Monday, March 18, 2013

A Million Miles

I just got back home from a one-week family vacation to Hawaii.
The last time we took a family vacation, I think I was 12, so it has been about 10 years.
The background is that my aunt moved to the Big Island over the summer for a new job and my mom decided that during spring break, we should all go down and visit and see hawaii. Hawaii!

I can't possibly sum up the week as a blog, other than stating that one week is not long enough to visit Hawaii. But I do have lots of things I've been thinking about.

First, time.
There is a 6 hour time difference between the East Coast and Hawaii. This means that our 11-hour plane ride there from new york was actually only 5 hours long. Subsequently, we left Hawaii at 8pm saturday night and arrived at our house more than 24 hours later.

But time is so much more than just the numbers on our clocks.
That week in Hawaii was a trip that stopped time.
Perhaps because of the jetlag, none of us could ever keep straight what day of the week it was.
By the time Friday rolled around and we were exploring Volcano National Park, Wednesday's coral reef snorkeling felt simultaneously  an instant and a year in the past. The Island is so diverse and varied, and we saw so much and did so many things that it all became a blur of the past. I have immediate, happy memories of this vacation.

And yet, this was a family vacation.
Every moment of it felt like I was 12 again.
School disappeared and it was just me and my brother sharing the backseat of a rental car while Mom and Dad carted us around to all the things we had to see. These memories became memories of a time that was literally 10 years ago, and may be 10 years into the future, as well.

I left hawaii absolutely dreading to have class tomorrow morning. Vacation should last forever. There are too many mountains to climb and too much lava to see.

This trip is also significant because I started and finished a book on the plane. Donald Miller's A Million Miles in a Thousand Years has been in my pile of books for a while and I figured I'd finally give it a go. And that book sure did speak to me.
It's significant because Don's point in the book is that we need to be using our lives to live stories, interesting ones. Hawaii is a story to me. But this trip isn't the whole thing. I feel as if that little (big) island started a chapter of a story in my life. I feel almost how people talk about feeling when they come home from missions trips, all bubbly about how such and such a country changed their life and everyone needs to go there to experience the wonderment. There is some sort of inexplicable pull and draw for me now. Like, now that I've been there, and spent a week trying to pronounce the names of places, and driven all over and shopped at their walmarts, that it is a familiar place to me. That I should want to visit any chance I get and be exited any time someone mentions the Big Island. The same way I feel about Troy, where I called home for 9 months and spent uncountable energy exploring and habitating.
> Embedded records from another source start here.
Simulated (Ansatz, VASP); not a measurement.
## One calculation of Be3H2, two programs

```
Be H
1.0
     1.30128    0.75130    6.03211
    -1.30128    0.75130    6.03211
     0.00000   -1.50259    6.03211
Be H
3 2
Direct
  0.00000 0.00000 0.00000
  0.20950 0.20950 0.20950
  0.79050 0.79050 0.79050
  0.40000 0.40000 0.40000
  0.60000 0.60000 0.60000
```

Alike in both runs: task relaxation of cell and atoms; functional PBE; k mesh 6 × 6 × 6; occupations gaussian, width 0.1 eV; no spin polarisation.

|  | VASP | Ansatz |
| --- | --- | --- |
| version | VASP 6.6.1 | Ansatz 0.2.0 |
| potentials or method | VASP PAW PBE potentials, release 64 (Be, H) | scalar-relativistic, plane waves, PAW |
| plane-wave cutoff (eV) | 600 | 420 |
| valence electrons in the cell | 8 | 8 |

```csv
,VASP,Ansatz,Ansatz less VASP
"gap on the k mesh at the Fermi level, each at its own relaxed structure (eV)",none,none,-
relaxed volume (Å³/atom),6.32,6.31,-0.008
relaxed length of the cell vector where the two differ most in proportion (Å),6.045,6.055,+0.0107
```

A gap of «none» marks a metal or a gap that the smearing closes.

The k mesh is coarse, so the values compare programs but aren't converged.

But most of all, it drops me off back here, at UNH, with 2 months left before I have the great and sincere privilege of beginning a life so expectedly boring that I am honestly quite frightened about it.
Don reminded me that I never really wanted a boring and regular desk job, but has left me asking myself what I could possibly expect myself to do about it.

Don also has me thinking that I need to start recording my memories, so that I can't forget them and so that I can figure out the story of where I've been.